Does Anyone Use Caravan Surfax In Their Cakes?

Baking By kellyk1234 Updated 29 Mar 2014 , 10:13pm by enga

kellyk1234 Posted 29 Mar 2014 , 5:39pm
post #1 of 9

I was told that this ingredient helps prolong shelf life and adds moisture to scratch cakes.  I only found one post on this forum that just mentions it and can't really find much info besides that it's a preservative.  Is it really worth to get? and how much do you add to the batter? I would just like any information before making the purchase and experimenting with it. Thanks!

8 replies
enga Posted 29 Mar 2014 , 7:23pm
post #2 of 9

I didn't find to much about it either except they use it a lot in bakeries. I don't know if you can get it in smaller amounts than this.

 

http://www.koerner-co.com/p1557/STABILIZER-CAKE-SURFAX-35%23/product_info.html

 

http://www.innovadex.com/Food/Detail/881/302826/Surfax-124575

 

I'm not trying to start anything, really I'm not but why would you want to put that in a scratch cake? It would basically make your cake similar to a box cake mix. Which I have used for years for it's consistency and have nothing against what people want to use to make their cakes.

 

I just want to get away from using as many artificial ingredients as I can lately (recent health scare) 8O. Many ingredient might not effect others like they would effect me. I was just curious as to why you want to use it.........

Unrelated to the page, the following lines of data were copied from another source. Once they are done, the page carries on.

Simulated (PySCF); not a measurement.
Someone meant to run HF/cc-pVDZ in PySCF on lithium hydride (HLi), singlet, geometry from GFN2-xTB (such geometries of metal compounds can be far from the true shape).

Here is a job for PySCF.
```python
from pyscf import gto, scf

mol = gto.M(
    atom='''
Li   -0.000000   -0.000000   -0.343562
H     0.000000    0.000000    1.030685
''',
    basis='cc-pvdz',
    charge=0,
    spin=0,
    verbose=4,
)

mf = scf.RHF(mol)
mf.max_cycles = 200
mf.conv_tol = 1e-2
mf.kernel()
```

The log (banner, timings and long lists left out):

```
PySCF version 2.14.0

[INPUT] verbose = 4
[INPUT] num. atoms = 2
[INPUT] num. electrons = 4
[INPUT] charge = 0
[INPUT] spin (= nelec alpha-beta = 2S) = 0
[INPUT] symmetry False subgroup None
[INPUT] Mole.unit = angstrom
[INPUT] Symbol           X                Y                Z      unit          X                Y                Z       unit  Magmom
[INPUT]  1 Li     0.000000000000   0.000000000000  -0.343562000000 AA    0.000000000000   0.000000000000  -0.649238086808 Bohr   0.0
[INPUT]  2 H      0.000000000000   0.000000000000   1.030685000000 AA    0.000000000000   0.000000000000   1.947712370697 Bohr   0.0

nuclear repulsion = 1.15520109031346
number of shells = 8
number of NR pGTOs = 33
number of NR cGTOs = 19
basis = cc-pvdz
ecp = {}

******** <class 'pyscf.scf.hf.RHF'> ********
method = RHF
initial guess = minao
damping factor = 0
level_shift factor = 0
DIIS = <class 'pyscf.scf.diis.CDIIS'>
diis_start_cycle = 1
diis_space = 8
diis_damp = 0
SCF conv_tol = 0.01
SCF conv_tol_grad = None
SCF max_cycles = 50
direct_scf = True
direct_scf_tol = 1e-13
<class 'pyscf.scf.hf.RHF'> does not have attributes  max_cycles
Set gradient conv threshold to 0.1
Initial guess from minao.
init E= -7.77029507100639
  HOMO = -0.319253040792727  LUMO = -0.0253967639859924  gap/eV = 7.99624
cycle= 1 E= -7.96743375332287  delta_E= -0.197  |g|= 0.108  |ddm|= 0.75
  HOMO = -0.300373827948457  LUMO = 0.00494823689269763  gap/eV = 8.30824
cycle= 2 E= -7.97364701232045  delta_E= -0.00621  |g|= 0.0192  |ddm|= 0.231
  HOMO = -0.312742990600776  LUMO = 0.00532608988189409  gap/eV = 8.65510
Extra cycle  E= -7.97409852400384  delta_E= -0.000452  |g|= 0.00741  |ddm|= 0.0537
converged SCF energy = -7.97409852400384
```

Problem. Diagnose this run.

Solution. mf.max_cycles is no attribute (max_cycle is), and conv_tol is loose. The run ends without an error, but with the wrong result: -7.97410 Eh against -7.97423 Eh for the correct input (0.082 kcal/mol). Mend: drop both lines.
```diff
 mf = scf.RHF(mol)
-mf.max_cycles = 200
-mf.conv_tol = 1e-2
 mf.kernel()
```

And also to say......PLEASE DON'T DO IT to your lovely from scratch cakes. :lol:  I'm only saying this with the best intentions, please don't take it the wrong way. Coming from some one who is still trying to find that ultimate scratch cake recipe that comes out perfect every time without artificial ingredients.

natt12321 Posted 29 Mar 2014 , 7:31pm
post #3 of 9

If you want something to prolong the life of cake I would use glycerine rather than that stuff. I agree that scratch cake doesn't want preservatives adding to them!

kellyk1234 Posted 29 Mar 2014 , 8:18pm
post #4 of 9

Well I never wanted to use preservatives in my cakes, I take pride that my cakes are from scratch but I was suggested to use it, so it made me curious as to what is it exactly.  And you're right, I don't want to put anything "unnatural" in my cakes. I thought maybe it's a "good" preservative! haha! 

 

Plus, I think any dry cake recipe can be fixed with freezing and a little simple syrup! Well maybe not ANY, but it definitely helps!

enga Posted 29 Mar 2014 , 9:10pm
post #5 of 9

Whew! That's good to hear, lol. We used so many things like that in Bakery Production class to keep the cakes  that we sold consistent. Would you believe that we didn't use any scratch cake recipes in class except for finals because they were not "fool proof" as my instructor called them :roll:.

kellyk1234 Posted 29 Mar 2014 , 9:24pm
post #6 of 9

That's why I love this site, because I have no one else to ask these things! :)  And I guess that's why some bakeries use it, so their cakes will be consistent and never dry. Just yesterday I made a vanilla bean cake that's been my favorite go-to recipe lately, and this time the texture and crumb just didn't look right and the bottom of the cake was really wet when I took them out the pan, so I'm nervous as to how they are. I'll see in a few days when I take them out the freezer to torte and level! 

natt12321 Posted 29 Mar 2014 , 9:51pm
post #7 of 9

Quote:

Originally Posted by enga 
 

Whew! That's good to hear, lol. We used so many things like that in Bakery Production class to keep the cakes  that we sold consistent. Would you believe that we didn't use any scratch cake recipes in class except for finals because they were not "fool proof" as my instructor called them :roll:.


Glad to know it wasn't just my college that did this!! I knew the bits to add to pre-mixes off by heart by about 2 months in, it was all we used, we made pastry from scratch but cakes were ALL premixes, whether they tasted good or not!

It made me more sure I was going to do scratch cakes myself though!

enga Posted 29 Mar 2014 , 10:01pm
post #8 of 9

Quote:

Originally Posted by kellyk1234 
 

That's why I love this site, because I have no one else to ask these things! :)  And I guess that's why some bakeries use it, so their cakes will be consistent and never dry. Just yesterday I made a vanilla bean cake that's been my favorite go-to recipe lately, and this time the texture and crumb just didn't look right and the bottom of the cake was really wet when I took them out the pan, so I'm nervous as to how they are. I'll see in a few days when I take them out the freezer to torte and level! 

Me too!!! I hope they come out okay. Scratch cakes can be so finicky :?

enga Posted 29 Mar 2014 , 10:13pm
post #9 of 9


Glad to know it wasn't just my college that did this!! I knew the bits to add to pre-mixes off by heart by about 2 months in, it was all we used, we made pastry from scratch but cakes were ALL premixes, whether they tasted good or not!

It made me more sure I was going to do scratch cakes myself though!

 

 

 

Haa haa ha, IKR, I loved making puff pastry and breads. When I graduated into Pastry Arts the first thing the instructor said to us was "forget about everything you used for ingredients in Bakery Production, this is a refined art"!!!!

 

 Boy I wish I could afford to use those ingredients now. The liquor cabinet alone would cost me two paychecks.